The wait for CON_ACK seems like a good idea, though I wonder if
the waits shouldn't be performed **before** the commands are issued.
I'd also like to see a named constant for MDSCR_CON_ACK, and since
waiting for it is done in multiple places, perhaps wait_for_con_ack().
> + if (cs0_enable) { /* CS0 */
> + writel(0x04008050, &mmdc0->mdscr);
> + wait_for_bit(&mmdc0->mdscr, 1 << 14, 1);
> + }
> +
> + if (cs1_enable) { /* CS1 */
> + writel(0x04008058, &mmdc0->mdscr);
> + wait_for_bit(&mmdc0->mdscr, 1 << 14, 1);
> + }
> +}
> +
> +static void force_delay_measurement(int bus_size)
> +{
> + struct mmdc_p_regs *mmdc0 = (struct mmdc_p_regs *)MMDC_P0_BASE_ADDR;
> + struct mmdc_p_regs *mmdc1 = (struct mmdc_p_regs *)MMDC_P1_BASE_ADDR;
> +
> + writel(0x800, &mmdc0->mpmur0);
> + if (bus_size == 0x2)
> + writel(0x800, &mmdc1->mpmur0);
> +}
> +
> +static void modify_dg_result(u32 *reg_st0, u32 *reg_st1, u32 *reg_ctrl)
> +{
> + u32 dg_tmp_val, dg_dl_abs_offset, dg_hc_del, val_ctrl;
> +
> + /*
> + * DQS gating absolute offset should be modified from reflecting
> + * (HW_DG_LOWx + HW_DG_UPx)/2 to reflecting (HW_DG_UPx - 0x80)
> + */
> +
> + val_ctrl = readl(reg_ctrl);
> + val_ctrl &= 0xf0000000;
> +
Though this matches the app note and other implementations, I think
this would be easier to understand by shifting first and anding with
0x7ff.
> + dg_tmp_val = ((readl(reg_st0) & 0x07ff0000) >> 16) - 0xc0;
Especially since these calculations operate on the shifted values:
> + dg_dl_abs_offset = dg_tmp_val & 0x7f;
> + dg_hc_del = (dg_tmp_val & 0x780) << 1;
> +
> + val_ctrl |= dg_dl_abs_offset + dg_hc_del;
> +
> + dg_tmp_val = ((readl(reg_st1) & 0x07ff0000) >> 16) - 0xc0;
> + dg_dl_abs_offset = dg_tmp_val & 0x7f;
> + dg_hc_del = (dg_tmp_val & 0x780) << 1;
> +
> + val_ctrl |= (dg_dl_abs_offset + dg_hc_del) << 16;
> +
> + writel(val_ctrl, reg_ctrl);
> +}
> +
I'd recommend passing parameters of mx6_ddr_sysinfo (input) and
mx6_mmdc_calibration (output) to this routine.

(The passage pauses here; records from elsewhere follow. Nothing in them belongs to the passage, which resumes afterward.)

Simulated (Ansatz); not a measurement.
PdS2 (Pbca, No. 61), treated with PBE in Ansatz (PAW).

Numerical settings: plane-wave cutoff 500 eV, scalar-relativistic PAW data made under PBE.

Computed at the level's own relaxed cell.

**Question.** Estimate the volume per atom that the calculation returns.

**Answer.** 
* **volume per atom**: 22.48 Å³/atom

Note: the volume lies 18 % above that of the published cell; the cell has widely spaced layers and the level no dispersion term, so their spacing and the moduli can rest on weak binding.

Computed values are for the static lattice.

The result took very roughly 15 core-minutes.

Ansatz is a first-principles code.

> +int mmdc_do_write_level_calibration(void)
> +{
> + struct mmdc_p_regs *mmdc0 = (struct mmdc_p_regs *)MMDC_P0_BASE_ADDR;
> + struct mmdc_p_regs *mmdc1 = (struct mmdc_p_regs *)MMDC_P1_BASE_ADDR;
> + u32 esdmisc_val, zq_val;
> + u32 errors = 0;
> + u32 ldectrl[4];
I believe the 4 here comes from this calculation:
ddr_mr1 = ((sysinfo->rtt_nom & 1) ? 1 : 0) << 2 |
((sysinfo->rtt_nom & 2) ? 1 : 0) << 6;
> + u32 ddr_mr1 = 0x4;
> +
I'm not sure how this is useful (trying to proceed if things fail).
Have you seen this triggered?
> + /*
> + * Stash old values in case calibration fails,
> + * we need to restore them
> + */
> + ldectrl[0] = readl(&mmdc0->mpwldectrl0);
> + ldectrl[1] = readl(&mmdc0->mpwldectrl1);
> + ldectrl[2] = readl(&mmdc1->mpwldectrl0);
> + ldectrl[3] = readl(&mmdc1->mpwldectrl1);
> +
> + /* disable DDR logic power down timer */
> + clrbits_le32(&mmdc0->mdpdc, 0xff00);
> +
Either s/Adopt/Automatic/ or just get rid of Adopt...
This is a typo in the app note.
> + /* disable Adopt power down timer */
> + setbits_le32(&mmdc0->mapsr, 0x1);
> +
> + debug("Starting write leveling calibration.\n");
> +
> + /*
> + * 2. disable auto refresh and ZQ calibration
> + * before proceeding with Write Leveling calibration
> + */
Trusting the esdmisc value read from here seems like a bad idea.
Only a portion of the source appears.